A statement by Bosniak leader Bakir Izetbegovic that the status quo will remain in Bosnia, where no government has been formed since the election last year, until the “entity government level cannot command the state level” represents an act of blackmail, House of Representatives deputy speaker Nebojsa Radmanovic said on Wednesday.
Bosnia has no government established since the October 2018 election because the winning parties disagree over whether to send a document, the Annual National Programme (ANP), to NATO.
The country took the obligation over years ago through a consensus between the representatives of all three major ethnic groups. However, the Serb ruling Alliance of Independent Social Democrats (SNSD), which is also in power in the semi-autonomous Serb-dominated Republika Srpska (RS) entity, is against sending it. In line with neighbouring Serbia, the Republika Srpska National Assembly adopted a Resolution on Military Neutrality in 2017, meaning that it is opposed to entering any military organisations including NATO.
Bosnia’s three Presidency members must all approve the new Council of Ministers.
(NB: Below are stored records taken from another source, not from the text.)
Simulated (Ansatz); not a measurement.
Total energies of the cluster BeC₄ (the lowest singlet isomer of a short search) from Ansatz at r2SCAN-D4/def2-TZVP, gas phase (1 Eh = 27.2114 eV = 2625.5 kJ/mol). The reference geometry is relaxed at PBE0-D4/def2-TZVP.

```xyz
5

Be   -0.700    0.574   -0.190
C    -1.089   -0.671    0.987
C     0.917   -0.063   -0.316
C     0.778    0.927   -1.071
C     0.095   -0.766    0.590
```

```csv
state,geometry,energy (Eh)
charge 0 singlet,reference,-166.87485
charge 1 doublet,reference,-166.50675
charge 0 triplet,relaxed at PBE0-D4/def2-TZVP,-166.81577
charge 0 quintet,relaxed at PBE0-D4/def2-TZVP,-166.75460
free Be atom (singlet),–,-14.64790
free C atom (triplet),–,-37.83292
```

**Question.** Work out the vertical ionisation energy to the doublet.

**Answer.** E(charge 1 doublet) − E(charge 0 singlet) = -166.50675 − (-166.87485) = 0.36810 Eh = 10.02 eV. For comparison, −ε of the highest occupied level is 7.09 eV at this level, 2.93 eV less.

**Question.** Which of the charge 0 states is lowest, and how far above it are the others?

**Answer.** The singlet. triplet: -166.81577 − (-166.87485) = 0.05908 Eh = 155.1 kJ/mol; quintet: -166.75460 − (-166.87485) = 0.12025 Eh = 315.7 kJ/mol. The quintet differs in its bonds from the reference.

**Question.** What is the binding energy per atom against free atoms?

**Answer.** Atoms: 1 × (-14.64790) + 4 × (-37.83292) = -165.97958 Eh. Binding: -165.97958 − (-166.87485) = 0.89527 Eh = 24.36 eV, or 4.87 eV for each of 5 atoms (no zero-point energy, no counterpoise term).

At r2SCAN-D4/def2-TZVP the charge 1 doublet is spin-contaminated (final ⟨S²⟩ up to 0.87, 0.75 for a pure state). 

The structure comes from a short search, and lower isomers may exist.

The Bosniak member, Sefik Dzaferovic, comes from Izetbegovic’s Party for Democratic Action (SDA). He and his Croat colleague, Zeljko Komsic, insist on sending the ANP. They refuse to approve the naming of the new Council of Ministers Chairman, who is supposed to come from the SNSD, until the document is sent.
“The issue will remain in the status quo until the SNSD decides to accept that the entity level cannot command the state level,” Izetbegovic said.
But Radmanovic, a member of the SNSD, said this is not how the issue of forming the government should be discussed.
“Bosnia and Herzegovina is a country which has a Constitution and Izetbegovic often does not respect it while calling for others to be disciplined,” Radmanovic told journalists in Belgrade where he is attending an Interparliamentary Union meeting.
Radmanovic said Izetbegovic’s statement represents blackmail, arguing that nobody from the RS set any conditions for forming the government except for it to happen in accordance with the will of the people.